Financial newspaper

John Billy Kakonikos, of Lake Success, New York, a stockbroker formerly associated with Caldwell International Securities, was fined $10,000.00 and suspended for eighteen months from associating with any Financial Industry Regulatory Authority (FINRA) member in any capacity after consenting to findings that he effected unauthorized, as well as unsuitable and excessive trades in a customer account. Letter of Acceptance, Waiver and Consent, No. 2015045718107 (Nov. 11, 2016).
According to the AWC, between September 1, 2012, and September 30, 2013, Kakonikos made recommendations and effected trades on behalf of customer, EP, within EP’s securities account. Apparently, fifty percent of the one-hundred and seventeen trades effected in EP’s account had taken place without EP providing Kakonikos requisite authorization.

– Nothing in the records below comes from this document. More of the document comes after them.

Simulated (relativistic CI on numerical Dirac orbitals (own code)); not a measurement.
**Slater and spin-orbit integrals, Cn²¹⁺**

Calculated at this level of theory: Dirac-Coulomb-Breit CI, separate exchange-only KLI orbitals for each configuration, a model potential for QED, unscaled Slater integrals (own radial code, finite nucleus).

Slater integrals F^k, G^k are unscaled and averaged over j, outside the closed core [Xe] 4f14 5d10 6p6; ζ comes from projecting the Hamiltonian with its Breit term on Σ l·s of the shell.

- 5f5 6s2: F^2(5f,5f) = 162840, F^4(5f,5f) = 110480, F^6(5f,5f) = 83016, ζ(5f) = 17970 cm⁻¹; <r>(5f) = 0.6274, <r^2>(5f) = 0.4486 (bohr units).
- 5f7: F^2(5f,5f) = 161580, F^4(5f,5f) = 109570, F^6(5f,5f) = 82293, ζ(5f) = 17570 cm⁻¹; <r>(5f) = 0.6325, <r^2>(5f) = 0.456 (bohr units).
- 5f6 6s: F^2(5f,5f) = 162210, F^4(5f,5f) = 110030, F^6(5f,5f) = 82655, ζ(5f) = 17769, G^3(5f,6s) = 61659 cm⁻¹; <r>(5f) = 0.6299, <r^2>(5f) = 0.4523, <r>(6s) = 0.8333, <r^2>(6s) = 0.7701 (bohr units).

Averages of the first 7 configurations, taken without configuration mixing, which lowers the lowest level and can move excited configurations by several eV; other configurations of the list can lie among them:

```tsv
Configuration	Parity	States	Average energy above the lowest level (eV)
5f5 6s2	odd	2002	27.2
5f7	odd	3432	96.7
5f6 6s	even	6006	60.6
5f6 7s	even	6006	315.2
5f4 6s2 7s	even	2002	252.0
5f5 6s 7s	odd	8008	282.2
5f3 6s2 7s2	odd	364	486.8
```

The AWC revealed that EP’s account, pursuant to Kakonikos’ trading, was subject to a 49.79% cost/equity ratio and annual turnover rate of 13.68. Apparently, such trading caused EP to realize $72,524.53 in trading losses, even though Kakonikos generated $41,617.56 in commissions and fees. Ultimately, EP’s account was reportedly subject to overall costs of $53,168.22, which led EP to be subject to an overall 62.23% cost/equity ratio.
FINRA stated that Kakonikos’s trading was quantitively unsuitable and excessive for EP, in view of EP’s novice investment experience, needs, and financial circumstances. As such, FINRA found that Kakonikos’s conduct was violative of FINRA Rules 2010 and 2111.
FINRA also cited Kakonikos for effecting trades in EP’s account without authorization. Apparently, fifty-five transactions consisting of sales and purchases of securities were effected in EP’s account despite EP having no knowledge regarding such trades, nor having provided Kakonikos with any authorization. FINRA found that Kakonikos’s conduct in this regard was violative of FINRA Rule 2010.
FINRA Public Disclosure records reveal that Kakonikos has been subject to five customer arbitrations. Particularly, on August 10, 2004, Kakonikos was subject to a customer initiated investment related arbitration claim, in which the customer requested $109,536.00 in damages based upon allegations that Kakonikos effected trades in the customer’s account without authorization, and churned the customer’s account.
On March 13, 2006, a customer initiated investment related arbitration claim involving Kakonikos’ conduct was settled for $2,000.00 in damages based upon allegations that Kakonikos breached his fiduciary and contractual duties to the customer, made misrepresentations and omissions concerning investments.
On July 8, 2008, a customer initiated investment related arbitration claim involving Kakonikos’s actions was settled for $100,000.00 in damages based upon allegations against Kakonikos including breach of contract, breach of fiduciary duty, negligence, excessive trading, and churning.
On September 22, 2008, a customer filed an investment related arbitration claim involving Kakonikos’ conduct, in which the customer requested $130,000.00 in damages based upon allegations that Kakonikos traded in an excessive manner in the customer’s account. On November 10, 2008, a customer filed an investment related arbitration claim involving Kakonikos’s actions, in which the customer requested $17,442.00 in damages based upon allegations that Kakonikos made misrepresentations to the customer, and breached his fiduciary and contractual duties to the customer.
Since 1999, Kakonikos has been associated with six different broker dealers, two of which have been expelled by securities regulators for violation of federal securities laws or are otherwise defunct. Following Kakonikos’ termination from Caldwell International Securities, he became registered with Southeast Investments, N.C., Inc. from February of 2014 to February of 2016.